Relational Algebra Operations from Set Theory
1. The UNION, INTERSECTION, and MINUS Operations
The next group of relational algebra operations are the standard mathematical operations on sets. For example, to retrieve the Social Security numbers of all employees who either work in department 5 or directly supervise an employee who works in department 5, we can use the UNION operation as follows:
DEP5_EMPS ← σDno=5(EMPLOYEE)
RESULT1 ← πSsn(DEP5_EMPS)
RESULT2(Ssn) ← πSuper_ssn(DEP5_EMPS)
RESULT ← RESULT1 ∪ RESULT2
The relation RESULT1 has the Ssn of all employees who work in department 5, whereas RESULT2 has the Ssn of all employees who directly supervise an employee who works in department 5. The UNION operation produces the tuples that are in either RESULT1 or RESULT2 or both (see Figure 6.3), while eliminating any duplicates. Thus, the Ssn value ‘333445555’ appears only once in the result.

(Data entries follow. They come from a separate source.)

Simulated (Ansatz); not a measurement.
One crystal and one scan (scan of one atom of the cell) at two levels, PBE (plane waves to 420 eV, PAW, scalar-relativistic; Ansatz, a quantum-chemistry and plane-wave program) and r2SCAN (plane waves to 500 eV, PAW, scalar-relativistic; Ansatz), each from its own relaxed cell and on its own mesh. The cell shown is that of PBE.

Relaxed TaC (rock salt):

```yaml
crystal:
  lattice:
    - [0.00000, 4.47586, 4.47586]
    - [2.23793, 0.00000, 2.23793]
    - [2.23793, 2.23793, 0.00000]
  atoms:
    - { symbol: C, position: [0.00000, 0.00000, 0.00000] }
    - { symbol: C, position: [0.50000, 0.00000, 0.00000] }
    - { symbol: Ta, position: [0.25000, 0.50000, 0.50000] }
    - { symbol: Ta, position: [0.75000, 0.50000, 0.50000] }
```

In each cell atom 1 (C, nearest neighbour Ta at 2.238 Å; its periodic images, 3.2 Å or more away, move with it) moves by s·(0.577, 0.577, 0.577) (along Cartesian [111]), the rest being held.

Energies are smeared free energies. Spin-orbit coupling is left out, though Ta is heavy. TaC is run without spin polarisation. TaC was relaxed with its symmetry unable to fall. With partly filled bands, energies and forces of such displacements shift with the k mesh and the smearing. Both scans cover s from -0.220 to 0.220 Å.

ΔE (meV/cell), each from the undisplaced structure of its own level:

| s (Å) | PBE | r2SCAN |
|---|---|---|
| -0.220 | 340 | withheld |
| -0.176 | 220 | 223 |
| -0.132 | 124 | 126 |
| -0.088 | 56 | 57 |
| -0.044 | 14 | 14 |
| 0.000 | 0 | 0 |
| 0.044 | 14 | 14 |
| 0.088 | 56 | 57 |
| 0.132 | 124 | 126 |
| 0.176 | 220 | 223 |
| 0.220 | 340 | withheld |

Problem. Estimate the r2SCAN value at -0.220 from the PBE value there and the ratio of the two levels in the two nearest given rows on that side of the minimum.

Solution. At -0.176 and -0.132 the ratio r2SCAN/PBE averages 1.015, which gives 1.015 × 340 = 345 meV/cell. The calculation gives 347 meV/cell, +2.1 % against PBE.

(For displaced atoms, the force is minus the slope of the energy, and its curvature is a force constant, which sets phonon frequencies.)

Several set theoretic operations are used to merge the elements of two sets in various ways, including UNION, INTERSECTION, and SET DIFFERENCE (also called MINUS or EXCEPT). These are binary operations; that is, each is applied to two sets (of tuples). When these operations are adapted to relational databases, the two relations on which any of these three operations are applied must have the same type of tuples; this condition has been called union compatibility or type compatibility. Two relations R(A1, A2, ..., An) and S(B1, B2, ..., Bn) are said to be union compatible (or type compatible) if they have the same degree n and if dom(Ai) = dom(Bi) for 1 f i f n. This means that the two relations have the same number of attributes and each corresponding pair of attributes has the same domain.
We can define the three operations UNION, INTERSECTION, and SET DIFFERENCE on two union-compatible relations R and S as follows:
■ UNION: The result of this operation, denoted by R ∪ S, is a relation that includes all tuples that are either in R or in S or in both R and S. Duplicate tuples are eliminated.
■ INTERSECTION: The result of this operation, denoted by R ∩ S, is a relation that includes all tuples that are in both R and S.
■ SET DIFFERENCE (or MINUS): The result of this operation, denoted by R – S, is a relation that includes all tuples that are in R but not in S.
We will adopt the convention that the resulting relation has the same attribute names as the first relation R. It is always possible to rename the attributes in the result using the rename operator.
Figure 6.4 illustrates the three operations. The relations STUDENT and INSTRUCTOR in Figure 6.4(a) are union compatible and their tuples represent the names of students and the names of instructors, respectively. The result of the UNION operation in Figure 6.4(b) shows the names of all students and instructors. Note that duplicate tuples appear only once in the result. The result of the INTERSECTION operation (Figure 6.4(c)) includes only those who are both students and instructors.
Notice that both UNION and INTERSECTION are commutative operations; that is,
R ∪ S = S ∪ R and R ∩ S = S ∩ R
Both UNION and INTERSECTION can be treated as n-ary operations applicable to any number of relations because both are also associative operations; that is,
R ∪ (S ∪ T ) = (R ∪ S ) ∪ T and (R ∩ S ) ∩ T = R ∩ (S ∩ T )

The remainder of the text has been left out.